(continuing a thread from D.learn)
Eiffel supports an 'old' construct in post-conditions. For example, an
Add method of a Bag class (generic collection container) might verify
that exactly one element was added to the collection, not zero and not
more than one:
Add(newItem : T) is
do
-- insert newItem into the Bag
ensure
exactly_one_added: count = old count + 1
end
D2 post-conditions do not provide 'old', and are less useful than they
could be for its lack.
(Note: D post-conditions appear to be applicable to bare statements, not
just functions. I don't see the point of statement post-conditions --
you can do the same thing with 'assert' -- so I focus here on function
post-conditions.)
It has been suggested that 'unittest' largely obviates the need for
'old'. I disagree with this view. A unit test verifies only the
conditions that it explicitly proposes. In contrast, a post-condition
will exercise "real-world data" in production-level runs during testing,
and is thus likely to trigger on conditions that the unit test never sees.

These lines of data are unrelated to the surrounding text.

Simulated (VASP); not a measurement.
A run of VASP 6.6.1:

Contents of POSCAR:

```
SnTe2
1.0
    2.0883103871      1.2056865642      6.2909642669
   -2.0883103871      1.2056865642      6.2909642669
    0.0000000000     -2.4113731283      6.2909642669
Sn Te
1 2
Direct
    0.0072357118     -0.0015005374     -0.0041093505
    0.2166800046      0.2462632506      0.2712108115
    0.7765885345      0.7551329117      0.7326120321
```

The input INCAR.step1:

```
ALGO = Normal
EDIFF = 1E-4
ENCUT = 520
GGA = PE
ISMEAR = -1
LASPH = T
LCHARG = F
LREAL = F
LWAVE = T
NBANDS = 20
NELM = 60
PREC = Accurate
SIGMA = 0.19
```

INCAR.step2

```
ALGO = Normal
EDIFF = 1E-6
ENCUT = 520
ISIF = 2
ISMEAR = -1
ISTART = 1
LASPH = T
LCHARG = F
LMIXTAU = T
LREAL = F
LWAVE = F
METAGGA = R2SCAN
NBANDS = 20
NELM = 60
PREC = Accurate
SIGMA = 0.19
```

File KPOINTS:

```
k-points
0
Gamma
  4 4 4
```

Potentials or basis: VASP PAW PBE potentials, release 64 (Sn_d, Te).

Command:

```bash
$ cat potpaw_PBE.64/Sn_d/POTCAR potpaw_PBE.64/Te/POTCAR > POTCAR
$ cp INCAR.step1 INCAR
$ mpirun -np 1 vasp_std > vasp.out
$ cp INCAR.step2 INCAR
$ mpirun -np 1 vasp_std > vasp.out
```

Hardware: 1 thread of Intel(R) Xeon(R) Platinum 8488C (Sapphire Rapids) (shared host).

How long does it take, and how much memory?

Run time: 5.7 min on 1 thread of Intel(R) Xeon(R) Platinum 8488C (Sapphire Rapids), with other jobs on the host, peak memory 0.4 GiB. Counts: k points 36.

In the D.learn thread, Jonathan M Davis and Ali Çehreli comment
JMD> IIRC, old was rejected because it added extra complication for
little value.
AÇ> Yes, there were technical difficulties in making the stack
frame at the call point available to the stack frame at the exit point.
Another difficulty is examining the post-condition code for 'old expr'
or 'old(expr)' and hoisting those elements out of the middle of an
expression for prestate capture.
I want to propose a syntax extension that, it seems to me, makes it
easier for the compiler to do all of this.
In D2, a post-condition is introduced with either 'out(result)' or
'out(...)' [the latter now elided(??) to merely 'out']. That is, 'out'
has what appears to be something like an argument list. Let's use it:
void foo(T param_T, Q param_Q)
out(result, X preX = exprX, Y preY = exprY) { // <== prestate
captures added to out "argument" list HERE
// various assert()s using the captured prestates
}
body {
// ..actual body of foo()
}
A lowering of this would look something like
void foo(T param_T, Q param_Q) {
X __fresh_symbol_for_preX = exprX;
Y __fresh_symbol_for_preY = exprY;
// ..actual body of foo()
assert(__postcondition_code);
}
That is, the compiler would hoist the prestate variables (and the code
that sets their values) out of the "argument" list, and inject them into
the function body at its very start, much like a template instantiation.
Notes:
+ "erasing" the actual symbols in the argument list and replacing
them with compiler-generated fresh symbols hides those symbols from the
function body code (which should not know of them)
+ but those captured prestate-values exist at the outermost scope
of the function body, just as the returned value of the function does.
If we can pass the magic symbol 'result' to the post-condition, we
should be able to pass
the captured prestate
+ the scope and condition-at-time-of-evaluation for exprX and
exprY are exactly what we want: they have access to anything that the
function body can access (such as variables in enclosing functions,
class members etc.) but NOT to
local declarations (which they should not be able to see) because those
haven't been declared yet; they are part of the function body code that
follows the injected prestate-capture code
+ the compiler is relieved of the burden of sniffing out "old"
sub-elements of expressions in the post-condition body and figuring out
exactly what bits of frame and scope need to be preserved to compute
them. The onus is on
the programmer to declare what prestate he wants to verify, and how to
capture it, to whatever level of complexity he wants or needs to employ
+ exprX etc. can use any syntax element that is legal within the
function body (since it is hoisted and injected *into* the function body
by the compiler), including things like lambda functions, etc. (In
practice, "old"
expressions in post-conditions tend to be pretty tame.)
+ the programmer can name the captured prestate values with any
symbols he wishes. This preserves some of the flavor of Eiffel's
per-post-condition labels.
+ capture of prestates is separated from evaluation of
post-function conditions *using* those prestates. This may make it more
obvious what's being tested and how.
+ no new 'old' keyword or magic 'old()' function needs to be added
to the language, particularly one that is useful only in this isolated
corner of the syntax
Two weird characteristics of this syntax:
- 'result' is evaluated AFTER the function body executes, but
prestate-captures are evaluated BEFORE the function body executes
- normal argument lists contain only expressions, not declarations
of symbols to be assigned from those expressions
I think the syntax is clean and flexible enough to forgive those
transgressions.
An example ('count' and 'color' here are members of an enclosing class,
not shown):
void change_count_and_color(int countIncrement, bool flipColor)
out (result, auto preCount = count, auto previousColor = color) {
assert(count == preCount + countIncrement);
if (flipColor) {
assert(color == ComplementaryColorOf(previousColor));
}
assert(isSensible(result));
}
body {
// ..actual body of the function
}
=========
Comments, criticisms, jeers and guffaws cheerfully invited. (Also "if
you're so smart, there's the source code, YOU implement it!" But then
*I'll* guffaw.)
-- Davidson